The Journal reported Tuesday that the Trump tariff may spur an unnamed panel manufacturer to invest in a new plant in Florida that will create 800 new jobs. But SEIA says it expects that the tariff will cost 23,000 U.S. jobs this year alone. It will also mean that billions of dollars of solar investments are likely to be postponed or canceled. Utility companies facing green-energy mandates from state governments will also suffer as it gets more costly to deliver solar-produced electricity.

Trump will also make doing the laundry great again, or at least more expensive. Goldman Sachs analyst Samuel Eisner wrote Tuesday that consumers can expect price increases for new machines of 8 to 20 percent depending on how much of the tariff the manufacturers decide to eat. Producers and workers are also losers. LG Electronics USA noted Tuesday that its new plant to make washers in Clarksville, Tenn., will be “the most advanced factory in the world” but warned that the tariff “hinders the ramp-up of the new plant and threatens many new U.S. jobs.”

Trump conducts trade policy as if U.S. trading partners have no recourse. With exports of $30.9 billion in 2016 and among the country’s highest level of exports per capita, South Carolina knows better. By justifying tariffs solely on the failure to compete, Trump is inviting other countries to do the same for their struggling companies. Their case at the World Trade Organization will also be a layup, allowing legal retaliation against U.S. exports.

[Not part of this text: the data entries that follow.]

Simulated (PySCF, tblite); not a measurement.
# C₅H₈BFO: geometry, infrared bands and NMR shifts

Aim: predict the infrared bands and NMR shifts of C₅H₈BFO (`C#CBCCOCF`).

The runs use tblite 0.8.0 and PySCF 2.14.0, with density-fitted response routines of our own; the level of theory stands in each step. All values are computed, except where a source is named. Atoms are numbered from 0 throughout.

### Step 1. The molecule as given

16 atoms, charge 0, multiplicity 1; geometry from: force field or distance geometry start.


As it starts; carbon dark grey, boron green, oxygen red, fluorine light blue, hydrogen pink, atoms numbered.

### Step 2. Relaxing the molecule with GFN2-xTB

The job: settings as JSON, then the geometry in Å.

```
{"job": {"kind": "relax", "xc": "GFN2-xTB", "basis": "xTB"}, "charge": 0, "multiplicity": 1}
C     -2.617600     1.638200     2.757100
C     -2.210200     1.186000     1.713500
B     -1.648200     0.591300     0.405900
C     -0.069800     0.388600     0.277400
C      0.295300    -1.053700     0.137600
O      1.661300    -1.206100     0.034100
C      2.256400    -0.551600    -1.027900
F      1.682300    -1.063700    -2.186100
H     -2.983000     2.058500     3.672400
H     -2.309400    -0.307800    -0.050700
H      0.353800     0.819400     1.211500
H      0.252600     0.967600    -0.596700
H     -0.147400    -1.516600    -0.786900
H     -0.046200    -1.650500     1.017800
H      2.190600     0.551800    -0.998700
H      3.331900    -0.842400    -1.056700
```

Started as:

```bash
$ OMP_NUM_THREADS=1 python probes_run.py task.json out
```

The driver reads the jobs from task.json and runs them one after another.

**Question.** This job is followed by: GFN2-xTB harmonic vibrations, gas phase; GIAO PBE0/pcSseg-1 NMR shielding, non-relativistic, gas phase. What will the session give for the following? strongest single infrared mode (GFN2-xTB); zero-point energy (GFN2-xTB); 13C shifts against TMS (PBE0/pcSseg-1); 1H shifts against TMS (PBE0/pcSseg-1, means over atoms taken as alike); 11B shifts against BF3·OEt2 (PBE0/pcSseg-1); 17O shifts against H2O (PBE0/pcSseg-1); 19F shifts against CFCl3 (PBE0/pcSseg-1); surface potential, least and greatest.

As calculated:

By the way, if the president thinks these new border taxes will hurt China, he’s mistaken again. China ran a distant fourth as a producer of solar cell and modules for the U.S. in 2017, after Malaysia, South Korea and Vietnam. Korea and Mexico are the two largest exporters of washing machines to the U.S. Trump’s tariffs are an economic blunderbuss that will hit America’s friends abroad and Trump’s “forgotten” men and women at home.